Reticulum networks are self-configuring. Nodes discover each other through announces - broadcast packets that advertise destination availability. This chapter covers the announce system and path discovery.
In a mesh network, how does node A find node G?
[A]----[B]----[C]
| | |
[D]----[E]----[F]
| | |
[G]----[H]----[I]Without central coordination, nodes must: 1. Advertise their existence 2. Learn about other nodes 3. Build routing tables 4. Forward packets toward destinations
Reticulum solves this with announces and a path table.
An announce broadcasts a destination’s identity to the network.

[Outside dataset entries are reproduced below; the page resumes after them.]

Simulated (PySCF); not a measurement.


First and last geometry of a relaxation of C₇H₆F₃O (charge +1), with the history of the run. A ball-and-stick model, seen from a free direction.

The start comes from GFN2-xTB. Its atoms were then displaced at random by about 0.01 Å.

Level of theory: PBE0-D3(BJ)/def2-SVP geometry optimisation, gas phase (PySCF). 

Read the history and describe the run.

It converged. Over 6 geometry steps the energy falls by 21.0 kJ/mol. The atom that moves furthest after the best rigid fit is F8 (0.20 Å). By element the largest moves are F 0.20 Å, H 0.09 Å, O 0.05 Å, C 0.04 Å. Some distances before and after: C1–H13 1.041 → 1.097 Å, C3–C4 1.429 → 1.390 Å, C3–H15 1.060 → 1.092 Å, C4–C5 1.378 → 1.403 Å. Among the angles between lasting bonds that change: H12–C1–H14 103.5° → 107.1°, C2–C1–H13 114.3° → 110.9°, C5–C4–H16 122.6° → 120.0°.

+------+------+-------------+---------+------------------+
|Header| Hops | Destination | Context | Announce Data |
| 0x01 | 1B | 16B | varies | variable |
+------+------+-------------+---------+------------------+
Header 0x01 = BROADCAST + Header1 + SINGLE + ANNOUNCE+-------------+-----------+-------------+-----------+----------+
| Public Key | Name Hash | Random Hash | Signature | App Data |
| 64 bytes | 10 bytes | 10 bytes | 64 bytes | variable |
+-------------+-----------+-------------+-----------+----------+
Minimum size: 148 bytes+-------------+-----------+-------------+---------+-----------+----------+
| Public Key | Name Hash | Random Hash | Ratchet | Signature | App Data |
| 64 bytes | 10 bytes | 10 bytes | 32 bytes| 64 bytes | variable |
+-------------+-----------+-------------+---------+-----------+----------+
Minimum size: 180 bytes| Field | Size | Description |
|---|---|---|
| Public Key | 64 bytes | X25519 (32B) + Ed25519 (32B) public keys |
| Name Hash | 10 bytes | Truncated hash of application name |
| Random Hash | 10 bytes | 5 random bytes + 5-byte timestamp |
| Ratchet | 32 bytes | Optional forward secrecy ratchet public key |
| Signature | 64 bytes | Ed25519 signature |
| App Data | Variable | Application-specific data |
Ratchet key: When present, the ratchet field contains an X25519 public key used for forward secrecy on single-packet communication. Senders encrypt to this ratchet key instead of the static identity key. The destination periodically rotates ratchet keys (default: every 30 minutes) and deletes old ones. This ensures that compromise of the static identity key doesn’t expose past messages. Ratchet support is optional and indicated by the context flag in the announce packet. See Chapter 5.10 for usage and Appendix A.8 for the full cryptographic details.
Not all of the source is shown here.